Question

If sin(x)=1/4 and sec(y)=5/3, where x and y lie between 0 and pi/2, evaluate sin(x+y)

Answer 1

The trigonometric identity sin(x+y) is given by the following formula:

`\sin (x+y)=\sin x\cdot\cos y+\cos x\cdot\sin y`

We need to find then cos(y), cos(x) and sin(y).

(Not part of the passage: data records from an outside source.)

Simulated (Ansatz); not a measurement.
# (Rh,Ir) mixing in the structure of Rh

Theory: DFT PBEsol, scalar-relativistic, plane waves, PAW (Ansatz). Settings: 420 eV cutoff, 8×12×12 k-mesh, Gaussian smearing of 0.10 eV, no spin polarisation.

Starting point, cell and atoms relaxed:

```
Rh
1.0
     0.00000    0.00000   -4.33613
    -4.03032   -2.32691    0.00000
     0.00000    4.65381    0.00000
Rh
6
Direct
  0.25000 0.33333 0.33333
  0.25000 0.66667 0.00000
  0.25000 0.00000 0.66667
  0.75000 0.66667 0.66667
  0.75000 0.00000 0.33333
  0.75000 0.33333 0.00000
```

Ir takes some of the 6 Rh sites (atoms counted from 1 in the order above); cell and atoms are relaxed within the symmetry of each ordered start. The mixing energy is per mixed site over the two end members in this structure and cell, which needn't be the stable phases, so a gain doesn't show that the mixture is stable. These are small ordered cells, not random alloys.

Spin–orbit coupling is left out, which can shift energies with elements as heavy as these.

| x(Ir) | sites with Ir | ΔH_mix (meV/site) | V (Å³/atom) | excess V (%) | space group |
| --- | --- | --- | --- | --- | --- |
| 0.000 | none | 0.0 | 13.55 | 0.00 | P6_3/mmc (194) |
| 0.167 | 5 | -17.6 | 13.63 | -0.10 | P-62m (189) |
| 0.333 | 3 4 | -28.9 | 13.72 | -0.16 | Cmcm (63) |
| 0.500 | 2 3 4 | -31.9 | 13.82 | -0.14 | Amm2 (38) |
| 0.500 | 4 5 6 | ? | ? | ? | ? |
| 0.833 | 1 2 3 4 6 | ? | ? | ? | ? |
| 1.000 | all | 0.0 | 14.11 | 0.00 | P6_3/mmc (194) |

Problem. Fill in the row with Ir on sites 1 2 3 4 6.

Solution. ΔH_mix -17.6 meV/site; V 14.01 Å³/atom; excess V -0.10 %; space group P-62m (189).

Other trigonometric identities we can use are:

`\begin{gathered} \sec y=(1)/(\cos y)\text{ Identity (1)} \\ \sin ^2a+\cos ^2a=1\text{ Identity (2)} \end{gathered}`

First, replace the sec(y) value and find cos(y):

`\begin{gathered} (5)/(3)=(1)/(\cos y) \\ \therefore\cos y=(1*3)/(5)=(3)/(5) \end{gathered}`

Now, apply the second identity to find cos(x) and sin(y):

`\begin{gathered} \sin ^2x+\cos ^2x=1 \\ \therefore\cos ^2x=1-\sin ^2x \\ \therefore\sqrt[]{\cos^2x}=\sqrt[]{1-\sin^2x} \\ \therefore\cos x=\sqrt[]{1-((1)/(4))^2} \\ \cos x=\sqrt[]{1-(1)/(16)^{}}=\sqrt[]{(1\cdot16-1\cdot1)/(16)} \\ \cos x=\sqrt[]{(15)/(16)}=\frac{\sqrt[]{15}}{\sqrt[]{16}}=\frac{\sqrt[]{15}}{4} \end{gathered}`

And now sin y=

`\begin{gathered} \sin ^2y=1-\cos ^2y \\ \therefore\sin y=\sqrt[]{1-\cos ^2y} \\ \therefore\sin y=\sqrt[]{1-((3)/(5))^2} \\ \sin y=\sqrt[]{1-(9)/(25)}=\sqrt[]{(1\cdot25-1\cdot9)/(25)} \\ \sin y=\sqrt[]{(16)/(25)}=\frac{\sqrt[]{16}}{\sqrt[]{25}}=(4)/(5) \end{gathered}`

Now, replace these values into the identity sin(x+y) and solve as follows:

`\begin{gathered} \sin (x+y)=\sin x\cdot\cos y+\cos x\cdot\sin y \\ \sin (x+y)=(1)/(4)\cdot(3)/(5)+\frac{\sqrt[]{15}}{4}\cdot(4)/(5) \\ \sin (x+y)=(1*3)/(4*5)+\frac{\sqrt[]{15}*4}{4*5} \\ \sin (x+y)=(3)/(20)+\frac{4\sqrt[]{15}}{20}=\frac{3+4\sqrt[]{15}}{20} \\ \sin (x+y)\approx0.925 \end{gathered}`